Sri Lanka: Supreme Court refuses to release Fonseka

By K. Ratnayake
24 February 2010

Sri Lanka’s Supreme Court yesterday turned down a request for an interim order to release defeated opposition candidate General Sarath Fonseka, who was detained by military police on February 8. The hearing involved a fundamental rights petition brought by Fonseka’s wife, Anoma, challenging the legality of the arrest.

The court ruling has a significant political impact. Fonseka, who lost the January 26 presidential election to President Mahinda Rajapakse, is preparing to stand in parliamentary elections called for April 8. He will now be effectively muzzled for the duration of the campaign, as the next hearing to consider the petition has been set for April 26.

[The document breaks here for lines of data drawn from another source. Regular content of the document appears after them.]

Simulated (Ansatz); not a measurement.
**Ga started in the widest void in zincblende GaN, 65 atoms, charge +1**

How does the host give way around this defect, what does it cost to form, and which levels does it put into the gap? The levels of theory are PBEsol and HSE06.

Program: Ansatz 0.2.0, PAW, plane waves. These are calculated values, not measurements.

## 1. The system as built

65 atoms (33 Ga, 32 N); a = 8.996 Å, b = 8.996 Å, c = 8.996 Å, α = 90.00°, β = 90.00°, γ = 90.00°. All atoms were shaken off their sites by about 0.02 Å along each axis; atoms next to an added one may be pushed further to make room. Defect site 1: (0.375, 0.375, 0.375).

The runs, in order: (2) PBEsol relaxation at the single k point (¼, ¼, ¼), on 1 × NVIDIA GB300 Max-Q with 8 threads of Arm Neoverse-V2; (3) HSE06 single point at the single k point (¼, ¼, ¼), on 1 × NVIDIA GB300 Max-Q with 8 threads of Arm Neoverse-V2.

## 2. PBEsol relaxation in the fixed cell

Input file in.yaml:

An initial hearing on February 12 ruled that the petition could proceed. A three-judge bench headed by Sri Lankan Chief Justice Asoka de Silva overruled objections by the attorney general’s lawyers. Yesterday’s hearing was presided over by a different three-judge bench headed by Shiranee Bandaranayake who was sworn in as acting chief justice on Sunday. De Silva, according to the state-owned Daily News, is making an overseas visit.

The court proceedings yesterday were visibly tense. Fonseka’s lawyer, Shibly Azis, complained that he had only received copies of objections to the petition from the attorney general the previous day and wanted time to prepare a submission. He was given 10 minutes to review the affidavits, but the court insisted that the hearing was confined to providing interim relief, not taking submissions.

At the first hearing, a relatively junior lawyer appeared for the attorney general. However at yesterday’s proceedings, Attorney General Mohan Peiris was present, appearing for the first respondent, Army Commander Jagath Jayasuriya. Other respondents included Defence Secretary Gotabhaya Rajapakse, who is the president’s brother, and several high-ranking military officers.

Azis argued that Fonseka’s detention had been illegal, saying that as a retired military officer he could not be arrested under military law. He pointed out that more than two weeks after Fonseka’s arrest, no charges had been filed. Azis reiterated his appeal for interim relief pending a final court decision: for Fonseka to be released with or without conditions; for his safety and well-being to be guaranteed; and for access to be granted to his lawyers and family members. 

The attorney general objected to any release prior to a final ruling. He sidestepped the issue of charges, saying that a “summary of evidence” was being recorded and would be completed within three weeks or so. Only then would the army commander decide whether to proceed with charges and a court-martial.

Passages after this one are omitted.